There has been a lot written about the political wisdom of Russ Feingold’s censure resolution, and we know that Arlen Specter will grant a Senate Judiciary Committee hearing on Feingold’s proposal this week. Yet Specter is already making noises that he will smack Feingold down and not let him build up too much a head of steam, because Specter thinks it is premature to move in Feingold’s direction until he, Specter, can try and get his own proposal through Congress on reining in the White House’s domestic spying abuses. We can safely assume that Specter will try and fail to pass a requirement that the FISA court provide oversight of Bush’s illegalities here, since Specter, as many of you have noted, is all talk and little action.
But assuming that Feingold's resolution runs into opposition this week because it deals with an issue for which the jury is still out (the NSA spying issue), perhaps Feingold can pivot and catch Specter off guard by
reframing the reason for his proposal onto ground that is already established: unchecked executive power not granted in the Constitution. Even if Specter and the rest of the GOP enablers want to hide behind a yet-to-be-concluded inquiry and resolution aimed at dealing with the specific issue of NSA spying, there isn’t one GOP senator who could justify letting Bush decide the true meaning of Congress when he issues his bill signing statements. A case in point was this past week, when it was reported that Bush signed the Patriot Act extension and decided in his bill signing statement that he wouldn’t necessarily comply with its reporting requirements to Congress on how the FBI was using the Act’s powers.

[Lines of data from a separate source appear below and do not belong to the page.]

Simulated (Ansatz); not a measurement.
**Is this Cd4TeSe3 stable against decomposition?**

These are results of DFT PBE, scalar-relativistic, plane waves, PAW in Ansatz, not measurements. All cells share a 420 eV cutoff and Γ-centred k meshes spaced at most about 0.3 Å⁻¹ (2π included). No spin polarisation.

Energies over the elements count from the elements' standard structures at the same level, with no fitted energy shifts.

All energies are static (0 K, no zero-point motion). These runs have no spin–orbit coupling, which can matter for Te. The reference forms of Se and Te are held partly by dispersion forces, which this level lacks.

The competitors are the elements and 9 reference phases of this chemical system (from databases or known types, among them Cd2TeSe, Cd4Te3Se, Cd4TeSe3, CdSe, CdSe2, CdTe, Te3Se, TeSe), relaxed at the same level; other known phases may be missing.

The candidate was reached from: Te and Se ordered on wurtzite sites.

If I were Feingold, I would challenge any GOP senator next week to support Bush’s actions here, and would broaden the basis for the censure resolution beyond the NSA spying program into the area of unchecked executive power, and make Specter and the rest of the GOP committee sycophants side with Bush clearly on this issue for the fall campaign. It will be politically easier to make a case against the White House and the Senate GOP incumbents this fall that a president who is no longer trusted shouldn’t be granted rubber-stamp authority to shred the Constitution by a GOP Congress, than it would be to fight this issue out on the more narrower but base-pleasing issue of domestic spying.